SEOUL, South Korea (AFP) — North Korea has warned it will retaliate if the global community ramps up sanctions over its latest round of weapons tests.
The warning comes as President Donald Trump threatened the United States was prepared to go it alone in bringing Pyongyang to heel if China did not step in.
The isolated state has quickened its missile program in recent months, with a volley of tests it says are putting it closer to acquiring the ability to hit the US mainland with a nuclear weapon.
US-based analysts have said North Korea appears to be preparing a new atomic test. It has staged five nuclear tests so far, two last year.
North Korea’s foreign ministry on Monday assailed Washington for its tough talk and for an ongoing joint military exercise with South Korea and Japan which Pyongyang sees as a dress rehearsal for invasion.

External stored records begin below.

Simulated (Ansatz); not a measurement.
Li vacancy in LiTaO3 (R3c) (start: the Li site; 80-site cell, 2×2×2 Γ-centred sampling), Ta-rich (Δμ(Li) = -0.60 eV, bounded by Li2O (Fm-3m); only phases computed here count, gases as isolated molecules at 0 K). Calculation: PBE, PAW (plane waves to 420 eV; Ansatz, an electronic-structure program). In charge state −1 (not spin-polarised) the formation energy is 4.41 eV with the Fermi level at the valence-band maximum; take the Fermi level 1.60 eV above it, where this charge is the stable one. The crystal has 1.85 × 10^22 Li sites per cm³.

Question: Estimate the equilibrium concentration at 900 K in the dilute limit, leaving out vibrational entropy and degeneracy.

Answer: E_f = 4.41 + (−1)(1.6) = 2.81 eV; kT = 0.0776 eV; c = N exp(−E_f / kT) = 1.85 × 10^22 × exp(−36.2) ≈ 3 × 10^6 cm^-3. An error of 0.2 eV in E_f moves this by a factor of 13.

The “reckless actions” are driving the tense situation on the Korean peninsula “to the brink of a war,” a ministry spokesperson was quoted as saying by the official KCNA news agency.
The idea that the US could deprive Pyongyang of its “nuclear deterrent” through sanctions is “the wildest dream.”
“Now that the US fails to face up to the trend of times but incites confrontation to strangle the DPRK (North Korea), the DPRK is left with no option but to take necessary counteraction against it.
The world will soon witness what eventful steps the DPRK will take to frustrate the hideous and reckless sanctions racket,” he said without elaborating.
North Korea frequently makes unspecific threats in its state media.
The statement comes ahead of a first face-to-face meeting between Trump and his Chinese counterpart Xi Jinping this week at the US president’s Mar-a-Lago resort in Florida.
The comment by the North’s foreign ministry spokesperson came hours before the US House of Representatives overwhelmingly passed a bill relisting the North as a state sponsor of terror, along with a resolution denouncing the North’s nuclear and missile development.
The US Treasury hit 11 North Korean business representatives and an industrial firm with sanctions last week, seeking to further isolate the country’s economy.
Professor Yang Moo-Jin of the University of North Korean Studies said the North is likely to hold off any provocative acts until after the Trump-Xi meeting.
“It is most likely to celebrate the 85th anniversary of the birth of its army on April 25 with either a sixth nuclear test, or the launch of a satellite or an ICBM test,” Yang told AFP.